Subject Re: [ib-support] Re: Please remove the ambiguity check
Author Claudio Valderrama C.
""Ann W. Harrison"" <aharrison@...> wrote in message
news:5.1.0.14.2.20011211110442.04290b48@......
>
> I was wrong. Claudio is absolutely correct that the ambiguity checking
> is done in DSQL and that all this ruckus has been about that. The engine
> never sees an ambiguous field reference - it can't be expressed in BLR.

I don't think that the conclusion is that you are wrong, but what's your
point of view: DSQL or the core engine. Let's say that IB's proprietary,
high level language is GDML. To me, there's no way to write ambuiguous field
references in GDML, since all fields are qualified and this seems to be
mandatory. So, GDML users probably never had a chance to complain... they
were used to fully qualified fields. The only internal language, BLR, works
with streams, rivers, lagoons (no lagoons no, unless we have a leak <g>) and
other concepts. There are several ways to visualize BLR in a human-readable
way to understand how a procedure or a simple SELECT is expressed.
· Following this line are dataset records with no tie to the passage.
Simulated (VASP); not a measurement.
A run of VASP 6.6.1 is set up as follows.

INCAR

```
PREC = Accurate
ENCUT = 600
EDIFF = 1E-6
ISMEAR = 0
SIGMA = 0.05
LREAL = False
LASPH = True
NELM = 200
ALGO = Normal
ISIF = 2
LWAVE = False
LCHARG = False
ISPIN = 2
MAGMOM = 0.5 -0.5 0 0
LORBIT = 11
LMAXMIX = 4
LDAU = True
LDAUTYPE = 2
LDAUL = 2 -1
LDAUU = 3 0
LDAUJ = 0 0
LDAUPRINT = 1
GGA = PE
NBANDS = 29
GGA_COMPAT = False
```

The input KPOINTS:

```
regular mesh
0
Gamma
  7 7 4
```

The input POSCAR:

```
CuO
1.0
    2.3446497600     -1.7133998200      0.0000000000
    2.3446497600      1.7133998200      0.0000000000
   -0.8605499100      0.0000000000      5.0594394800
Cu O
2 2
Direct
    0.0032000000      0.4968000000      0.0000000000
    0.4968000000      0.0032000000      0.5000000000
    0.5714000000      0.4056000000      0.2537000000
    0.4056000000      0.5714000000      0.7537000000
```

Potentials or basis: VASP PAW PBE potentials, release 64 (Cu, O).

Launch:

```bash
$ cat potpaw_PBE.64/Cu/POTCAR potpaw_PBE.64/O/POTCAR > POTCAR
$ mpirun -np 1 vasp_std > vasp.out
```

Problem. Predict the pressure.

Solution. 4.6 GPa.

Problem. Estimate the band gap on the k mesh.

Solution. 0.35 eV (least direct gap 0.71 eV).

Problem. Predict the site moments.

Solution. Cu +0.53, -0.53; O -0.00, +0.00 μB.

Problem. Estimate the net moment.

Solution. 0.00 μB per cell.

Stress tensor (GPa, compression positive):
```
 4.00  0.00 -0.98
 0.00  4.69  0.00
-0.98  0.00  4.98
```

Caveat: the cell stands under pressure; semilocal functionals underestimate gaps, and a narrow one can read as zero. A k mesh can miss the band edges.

Now, when SQL was crowned as the widely accepted language (language whose
standardarization is a joke if you compare db engines), it was declarative,
not procedural and didn't demand the users to qualify fields. I wonder what
do other engines with ambiguities. In the case of IB, the people that
developed or enhanced the DSQL layer chose to be "user friendly" and take
away from the user the burden of prefixing fiields with their owning table
or procedure (in the case of selectable stored procedures). It makes sense
for me in the typical case of one table. It starts to be confusing when you
have a sub-select. It becomes a problem when you have an inner join and
turns worse when you have an outer join.

For years, Borland NGs have been plagued by occasional posts from smart
people that realized that changing the order of table names in the FROM
clause could alter totally the result set. I found that the rule is: given
an ambiguous field, IB will pick the last table in the FROM list. This can
spoil totally the intended result from an outer join, for example. Worse,
someone posted that FB was returning different "random" results than IB in
this regard. Initially, the ambiguity check did a warning, but let's face
it, few tools care about warnings. They are poorly documented if documented
at all, including how to detect them.

Ann said that she was prepared to defend that change because the added
nuisance means no accidental wrong results. The rejection of those cases was
made mandatory. No warning, but error. The original code wasn't nice. I
thought I could report to the caller functions the number of times a field
is repeated. Once in the road, the idea proved to be nightmarish. I passed a
pointer to some functions to get back the result, but since there can be
several recusive invocations of the parsing code in the DSQL layer, it was
possible to get a number greater than one without having any ambiguity. The
original idea was to say "there's an ambiguity in the GROUP BY clause", for
example. Since it was abandoned, several calls piggybacked a parameter that
was no longer in use. The new code simply says that there's an ambiguous
field, gives the field name and the tables that share it. If you have a
40-lines SQL statement, good luck!

For anyone keeping an eye in fb-devel, it's evident that the code has to
undergo several modifications to not stop valid statements. At some time
between RC1 and RC2, Ann decided to rewrite the code. It looks better now,
without the legacy parameter that was abandoned. Any code rewriting is
traumatic and that wasn't the exception, just ask Ann. <g> But someone
discovered that the legacy Visigenic driver produces some ambiguous
statements, hence it couldn't query metatada. (I will keep to myself the
comments why someone would want to stick to the Visigenic or the Merant
drivers, when you have Gorham and Karyakin among others, both offering good
ODBC drivers.) So Ann made the ambiguity a warning in dialect 1 but an error
in dialect 3. Without need to say, the legacy ODBC drivers are not-dialect
aware, that in practical terms gets translated into dialect 1. This is how
FB RC2 will work. There's no config param, sorry.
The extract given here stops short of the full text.